Hallowed be Their name

The Breath of the Sun cover

On this blog, I would like to write about the translations I’m working on, both to show how the sausage is made and to bring myself to explain my translation decisions. This way, I’ll be able to further convince myself — and maybe you too — that they are relevant. (At a given time, of course: you always find fault with a translation you come back to later on.)

I’ll start then with the translation I’ve worked on for my Master’s degree: The Breath of the Sun (Aqueduct Press, 2018), by Isaac Fellman. There were several difficult aspects to this book, and I wasn’t sure which part to present here. The short-lived (and dishonest) crusade against the French neutral pronoun “iel” (which you can read about here) helped me decide, since I did use the infamous pronoun in my translation.

First, some context: the narrator, Lamat, has recently met Disaine, a scientist and former priestess. Disaine wants to hire Lamat as a guide to climb the mountain sitting atop of their world, the top of which, legend has it, goes beyond the stratosphere. Lamat belongs to the Holoh people: this mountain is a god to them, and they can’t climb it without respecting some complex ceremonies. Disaine implies that Lamat hasn’t had much trouble breaking her people’s taboos.

Here is her answer:


The original (p. 14):

“It wasn’t that,” I said, and looked over the basket at the side of the mountain, with its billion footholds in the snow. Snow on God’s body, dry and fine. “It wasn’t easy to break at all. But I thought — and I still think, even though it was such a disaster, even though people died and marriages ended…”
“Yes?”
“I grew up being told that God doesn’t want us to climb. That we wound Them with our feet, that we blood Them with our fingernails. And that I’m not sure it’s true. The Holoh are the only people who are visible to God. Why would They choose us, if not so that we could someday see Them face to face?”

My translation:

– Ce n’est pas ça », ai-je répondu en regardant, derrière la nacelle, la montagne et ses milliards de points d’appui dans la neige. De la neige sur le corps de Dieu, sèche et fine. « Ça n’a pas été facile du tout. Mais je me suis dit – et je me dis encore, malgré le désastre, même s’il y a eu des morts et des mariages brisés…
– Oui ?
– On m’a toujours dit que Dieu ne voulait pas qu’on grimpe. Que nos pieds Læ blessaient, que nos ongles L’écorchaient. Et je ne suis pas sûre que ce soit vrai. Les Holohs sont le seul peuple visible aux yeux de Dieu. Pourquoi nous choisirait-Iel, sinon pour que nous puissions un jour Læ voir en face ? »


Lamat uses the singular “They” to talk about God/the mountain, and the capital T reinforces the divine character of that being. Her using it is all the more interesting since Disaine uses “He”, the male singular pronoun, to talk about that same god. Theological discussions are frequent in the book, and it is important to render them in all their nuances. There is thus no way I could neutralise this difference in French and have both characters use the masculine singular pronoun il, all the more since gender is a central theme of the book.

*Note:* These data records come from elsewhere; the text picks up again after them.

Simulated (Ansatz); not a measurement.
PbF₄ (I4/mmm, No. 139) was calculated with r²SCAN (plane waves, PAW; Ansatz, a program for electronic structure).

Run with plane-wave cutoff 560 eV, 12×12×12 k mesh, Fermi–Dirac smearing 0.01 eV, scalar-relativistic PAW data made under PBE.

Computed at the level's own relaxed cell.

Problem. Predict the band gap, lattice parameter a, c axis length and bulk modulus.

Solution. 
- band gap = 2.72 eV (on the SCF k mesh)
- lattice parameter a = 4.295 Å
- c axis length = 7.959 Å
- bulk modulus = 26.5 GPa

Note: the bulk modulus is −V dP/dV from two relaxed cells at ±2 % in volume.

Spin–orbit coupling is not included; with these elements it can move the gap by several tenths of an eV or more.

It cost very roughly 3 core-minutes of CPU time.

At this stage, the translator worries. How are you supposed to translate this, in a language supposedly so hostile to gender-neutral terms? If using the singular they is perfectly appropriate in English (since at least 1375, the Oxford English Dictionary tells us), French is sorely lacking in the neutral pronoun department… at least that’s what I thought. Further research in the matter brought me to iel, of course, but I’ve also encountered ael, al, el, ol, ul, yel and even ille. Some of these are regionalisms, some already existing in Middle or Old French while some others are more recent creations, but there are many possibilities.

Close-up on "they" from William & the Werewolf (1375)
The use of the singular they is so old that it was first written þei ! Yes, it is actually older than the famous th which has caused so many pains to French students.

However, these are pronouns that few French readers are used to encountering. My translation would then automatically feel unfamiliar in a way that the original doesn’t, which is why I decided to use “iel” so as to make that discomfort minimal: a French reader understands it is a mix of il and elle, and it sounds common enough in French to not sound too alien.

That being settled, I still had to deal with “Them”. Again, the translator worries. It would indeed be regrettable to use the gender-neutral pronoun iel only to then pick the gendered objet pronouns le or la which would bring back Lamat’s neutral god to a male or female gender. More research led to more discoveries: I had at my disposal object pronouns such as Lo, Lea, Lu or even Lae. Lamat’s people feeling tradition-oriented and speaking a language that is somewhat archaic, I opted for using Lae and adding a ligature to get (rather rare in French, tied letters mainly appear in borrowings from Latin, which gives this pronoun a more historical feel).

This aren’t necessarily pronouns I use on a daily basis. I seldom read them, and hear them even less frequently, but I felt they would be the most appropriate option for this text. Of course, a reader who has never come across them will probably stumble at first: they will wonder briefly what iel is referring to, how to pronounce… But they will also perceive another aspect of what differentiates the two main characters, and it is my hope that they will understand better the book and its world because of this decision.